Where `abc123` and `def987` are substituted for the SHA-256 sum hexes of the

desired user passwords. These can be obtained by ex.

`echo -n PASS | sha256sum | cut -d' ' -f1`.



Token-based auth managers expect an HTTP `Authorization: Bearer TOKEN` header

and a

`Sec-WebSocket-Protocol: base64url.bearer.authorization.cryostat.${base64(TOKEN)}`

WebSocket SubProtocol header.

The token is never stored in any form, only kept in-memory long enough to

process the external token validation.



Basic credentials-based auth managers expect an HTTP

`Authorization: Basic ${base64(user:pass)}` header and a

`Sec-WebSocket-Protocol: basic.authorization.cryostat.${base64(user:pass)}`

WebSocket SubProtocol header.



If no appropriate auth manager is configured or can be automatically determined

then the fallback is the NoopAuthManager, which does no external validation

calls and simply accepts any provided token or credentials.

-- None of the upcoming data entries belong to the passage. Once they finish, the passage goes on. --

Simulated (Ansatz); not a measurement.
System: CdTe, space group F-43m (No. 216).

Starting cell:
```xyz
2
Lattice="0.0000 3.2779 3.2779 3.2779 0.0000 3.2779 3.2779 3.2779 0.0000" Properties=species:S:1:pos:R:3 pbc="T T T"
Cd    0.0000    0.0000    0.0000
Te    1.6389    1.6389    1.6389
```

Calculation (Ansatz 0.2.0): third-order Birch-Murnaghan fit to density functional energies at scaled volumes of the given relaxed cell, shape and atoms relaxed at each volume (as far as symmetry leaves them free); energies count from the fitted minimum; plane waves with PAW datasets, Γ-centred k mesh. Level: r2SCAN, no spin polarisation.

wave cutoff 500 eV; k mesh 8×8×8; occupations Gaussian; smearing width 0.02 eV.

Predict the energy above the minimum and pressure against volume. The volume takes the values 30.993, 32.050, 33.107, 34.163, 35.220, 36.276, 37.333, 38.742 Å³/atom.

## INCOMING JMX CONNECTION AUTHENTICATION



JMX connections into `cryostat` are secured using the default username

`"cryostat"` and a randomly generated password.  The environment variables

`CRYOSTAT_RJMX_USER` and `CRYOSTAT_RJMX_PASS` can be used to override

the default username and specify a password.



## API



Cryostat exposes an HTTP API that provides the backing for its web interface,

but is also intended as an automation or extension point for external clients.

For details about this API see [HTTP_API.md](./docs/HTTP_API.md),

[GRAPHQL.md](./docs/GRAPHQL.md), and

[DISCOVERY_PLUGINS.md](./docs/DISCOVERY_PLUGINS.md).